The Real Cause of Imposter Syndrome
Photo by Sydney Sims on Unsplash
Many talented people have dealt with imposter syndrome. It’s the uneasy feeling that you’re not nearly as good as other people think, that you don’t deserve your success, that you’re a fraud who will be “found out” at any moment and your life will come crashing down around you. Imposter syndrome takes “fake it ‘til you make it” and turns it into “I’m still faking it and nobody seems to notice yet, but it’s only a matter of time.”
Imposter syndrome happens because your skills, talent and ideas feel “normal” to you. Your creative decisions just seem like something you do rather than something unique or notable. Much of your talent comes from now-innate things that seem obvious to you, so you assume these things are obvious to others as well. The choices you make feel like natural choices, so you assume they’d be just as natural for someone else.
Even if you spent years working hard to build them, your abilities inevitably become part of your everyday, normal existence. They don’t seem like anything special in that context, but to outsiders they are very special. To some third parties, they are downright goddamn magical.
To the outside world you are impressive. You are clever and creative. You are doing something original, something cool, something they’d never think of. You make choices that wouldn’t have even occurred to them, you do things in a way they can’t even comprehend being able to do. And most importantly, other people also feel like they don’t know what they’re doing. They just try to hide it as much as you do. We’re all fake frauds pretending we feel like we belong.
Just like the heroes you admire for doing cool shit that you never would have thought of, people admire you for the same reason. Stop assuming that just because something comes naturally to you (even if it took years of hard work to make it feel natural), that means it is equally second nature to everyone else.
It’s not.
You’re cool as hell.
You’re interesting and unique.
Nobody is quite like you and that makes you exciting.

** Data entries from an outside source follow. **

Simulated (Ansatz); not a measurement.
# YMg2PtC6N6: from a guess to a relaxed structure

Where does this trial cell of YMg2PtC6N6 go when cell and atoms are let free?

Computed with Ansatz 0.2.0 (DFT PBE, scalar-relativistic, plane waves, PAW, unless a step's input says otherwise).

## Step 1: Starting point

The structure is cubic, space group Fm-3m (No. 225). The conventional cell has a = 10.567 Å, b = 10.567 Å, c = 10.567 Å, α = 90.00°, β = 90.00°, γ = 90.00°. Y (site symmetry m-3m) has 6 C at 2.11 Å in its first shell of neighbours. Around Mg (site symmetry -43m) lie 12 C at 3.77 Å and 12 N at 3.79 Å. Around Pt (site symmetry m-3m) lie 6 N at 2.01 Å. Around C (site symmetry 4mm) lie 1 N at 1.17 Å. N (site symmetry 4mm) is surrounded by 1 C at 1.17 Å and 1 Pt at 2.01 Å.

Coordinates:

Imposter syndrome is a giant pile of crap that comes from small picture, self-centered thinking. It comes from living in your head, like many creative people do. It comes from something that you think must be real but isn’t. It comes from you thinking creatively about everything except yourself.
Break out of it. Expand your perspective. Stop focusing so hard on yourself and focus outward on what you’re creating. You’re not a fraud. You’re an artist. Now go make something great.